Identify renamed photos

2024-11-03 perl Photo Path::Class hash Dictionary

This is mostly a reminder that perl hashes are pretty flexible and can easily handle large keys. In the case below I needed to find renamed photos. As I explained before, I use date-based naming scheme for my photos. After our last vacation in Corsica, my wife selected photos before I renamed them, so I needed to find photos from her folder in my renamed photos.

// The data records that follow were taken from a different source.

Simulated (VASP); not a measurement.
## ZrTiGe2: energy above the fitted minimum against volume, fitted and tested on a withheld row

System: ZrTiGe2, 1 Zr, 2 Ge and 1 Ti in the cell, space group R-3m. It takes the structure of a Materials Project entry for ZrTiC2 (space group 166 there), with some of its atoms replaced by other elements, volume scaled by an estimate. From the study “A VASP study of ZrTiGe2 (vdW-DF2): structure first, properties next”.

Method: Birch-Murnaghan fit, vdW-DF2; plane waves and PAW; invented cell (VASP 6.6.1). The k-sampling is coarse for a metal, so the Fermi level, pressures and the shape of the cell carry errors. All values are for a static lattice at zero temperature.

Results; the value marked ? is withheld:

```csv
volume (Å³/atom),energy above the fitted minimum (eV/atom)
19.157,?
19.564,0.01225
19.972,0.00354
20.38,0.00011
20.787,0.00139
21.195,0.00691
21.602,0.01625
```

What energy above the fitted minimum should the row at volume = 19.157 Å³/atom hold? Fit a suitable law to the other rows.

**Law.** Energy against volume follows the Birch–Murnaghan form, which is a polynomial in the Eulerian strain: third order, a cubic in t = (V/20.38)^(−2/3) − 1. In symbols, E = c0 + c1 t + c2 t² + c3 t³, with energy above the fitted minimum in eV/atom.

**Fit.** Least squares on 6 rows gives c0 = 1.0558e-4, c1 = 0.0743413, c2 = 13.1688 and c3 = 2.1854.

First I created signatures based on the content of each photo (about 10MB per file) and stored them in a hash:

use Path::Class qw(file dir);

my %signatures = map { scalar file($_)->slurp() => $_ } <*.jpg>;
warn "Signatures loaded for ", scalar @files, " files\n";

With the signatures in place, it was easy to list all files with matching content:

my $find_in = 'c:\\Photos\\2024\\240807 - Corsica';

my %reported = ();
for my $target (dir($find_in)->children) {
    next unless -f $target;       # check only files
    my $found = $signatures{ $target->slurp() };
    if(defined $found) {
        warn $target, "\n";
        $reported{ $found } = 1;
    }
}

This will report all renamed files that were found in her selection. You’ll notice I track found files in a hash to cross-check for any missing items. This helped me validate my script, as ideally, every file should be accounted for. Here is a code to report them:

for my $item (sort values %signatures) {
    next if $reported{ $item };
    warn "Not found $item\n";
}

This solution saved me the effort of manually sorting through over 1,000 files to match those I already had.